The Geneva Motor Show was Saab’s opportunity to get it’s message out – We’re alive and we’re here for the long term. It seems that message has been effective.
I know from personal experience that Victor Muller has been extremely difficult to contact over the last few days. I finally got hold of him earlier tonight – in a car – and he said the last day or so provided a furious schedule of press interviews and corporate presentations. I’ll have text from my interview with Victor as soon as possible, by the way.
So to some of the press coverage, then. These are just a few of the articles that have come out, but they’ve almost all been quite positive – telling the story as it’s been told to them. The message is starting to get through, it seems.
TTELA’s Magnus Nordberg is in Geneva and as usual, he’s been filing some excellent copy.
He had a short conversation with Vladimir Antonov, who was present at the Saab stand at Geneva to show his support for the company. Antonov spoke of how he learned of the decision, just off a plane that had landed in Stockholm. He also speaks of what’s needed to get back in:
It’s up to GM. We do our best to make it happen as soon as possible, but it’s not my decision, it is GM. They say tomorrow, it can happen tomorrow.
Nordberg also spoke with Jan-Ake Jonsson, who indicated that the goal for the future is to break even at around 85,000 vehicles per year.
Production will begin in earnest in Week 12 of this year and there are several thousand vehicles on order already. That number is due to rise by a fair bit when US orders come in.
Jan-Ake has also given an insight to Saab’s 100-day plan, which includes kick-starting the marketing for the 9-5, a lot of work carving Saab out of GM, establishing Saab’s own admin where it was previously done with GM, establishing distribution channels, etc.
The new 9-5 has eight of the ten features most wanted by premium buyers in today’s market. They’re working on the other two, as well.
That’s from another great TTELA article, Magnus Nordberg speaking with Andreas Andersson, the Saab 9-5 Product Manager. He says that the efficient diesel that’s coming in the 9-5 will be the most sought after model over all, and that all the technology in this new Saab – communications, adaptive drive, modern engines and gearbox options – set the 9-5 up as a genuine alternative to their main competition, the Audi A6.
The #1 concern for many of these customers is design. Performance and technology come after that.
Of course, TTELA is Trollhattan’s local news service, so you’d expect plenty of Saab reporting from them. It’s not just them, though…..
Auto Motor and Sport in Germany have this great photo from the Saab stand:
Text: The Moose shown in Geneva is a little tired. The good news: Saab is represented despite all the problems at the Geneva Motor Show.
Allt Om Motor, from DN.se, also has an article from Geneva.
Lasse Sward speaks with Jan-Ake Jonsson and asks many of the usual questions, getting some good answers from JAJ.

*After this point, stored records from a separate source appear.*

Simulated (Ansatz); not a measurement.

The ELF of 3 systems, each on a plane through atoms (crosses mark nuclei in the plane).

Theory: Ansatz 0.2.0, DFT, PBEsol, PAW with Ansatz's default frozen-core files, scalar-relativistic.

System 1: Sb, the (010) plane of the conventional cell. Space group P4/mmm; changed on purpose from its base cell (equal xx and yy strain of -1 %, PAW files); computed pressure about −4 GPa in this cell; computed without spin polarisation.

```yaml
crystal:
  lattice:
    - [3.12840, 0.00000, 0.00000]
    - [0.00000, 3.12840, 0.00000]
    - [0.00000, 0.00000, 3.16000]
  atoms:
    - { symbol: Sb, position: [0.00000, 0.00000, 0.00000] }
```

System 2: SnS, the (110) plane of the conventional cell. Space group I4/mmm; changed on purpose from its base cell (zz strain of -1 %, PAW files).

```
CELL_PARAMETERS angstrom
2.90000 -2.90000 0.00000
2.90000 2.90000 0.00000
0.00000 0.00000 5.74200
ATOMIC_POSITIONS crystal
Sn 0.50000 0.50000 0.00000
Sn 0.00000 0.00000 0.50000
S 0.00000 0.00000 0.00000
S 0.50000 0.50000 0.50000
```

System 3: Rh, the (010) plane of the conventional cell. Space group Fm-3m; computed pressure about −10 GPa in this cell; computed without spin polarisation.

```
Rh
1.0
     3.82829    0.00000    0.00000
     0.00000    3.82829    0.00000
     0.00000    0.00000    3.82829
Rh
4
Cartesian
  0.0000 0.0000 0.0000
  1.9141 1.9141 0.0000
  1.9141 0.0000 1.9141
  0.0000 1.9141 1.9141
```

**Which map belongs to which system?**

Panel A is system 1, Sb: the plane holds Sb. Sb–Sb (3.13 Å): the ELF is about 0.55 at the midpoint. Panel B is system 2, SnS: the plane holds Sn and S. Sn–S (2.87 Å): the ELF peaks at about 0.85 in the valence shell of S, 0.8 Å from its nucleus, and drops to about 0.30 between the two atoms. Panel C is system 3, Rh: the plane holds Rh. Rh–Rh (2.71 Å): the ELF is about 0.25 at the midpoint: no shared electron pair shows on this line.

The most interesting one, for me, was at the end:
LS: Victor Muller said in Detroit that the Saab to be successful, Saab be Saab, Saab may not be the Opel. It is well as many customers perceive the new 9-5, as an Opel in the shell?
JAJ -?No, there is a kind of mental thing that we need to disconnect. Take our 9-3, how many see it as an Opel Vectra? 9-5 is a Saab, but certainly, it was developed with GM. Next 9-3, however, in that we can further develop the Saab’s identity.
It certainly seems they’re aware of the need to separate identities and it’s a good thing. Victor Muller had some interesting things to say on this last week, which I’ll get to covering shortly in another article.
Swedish Radio are reporting on the potential effects for Spyker sales, with a possible doubling of sales in the offering.
Spyker will be looking to gain further profitability by using some of Saab’s engineering services. Services they would have had to purchase elsewhere previously.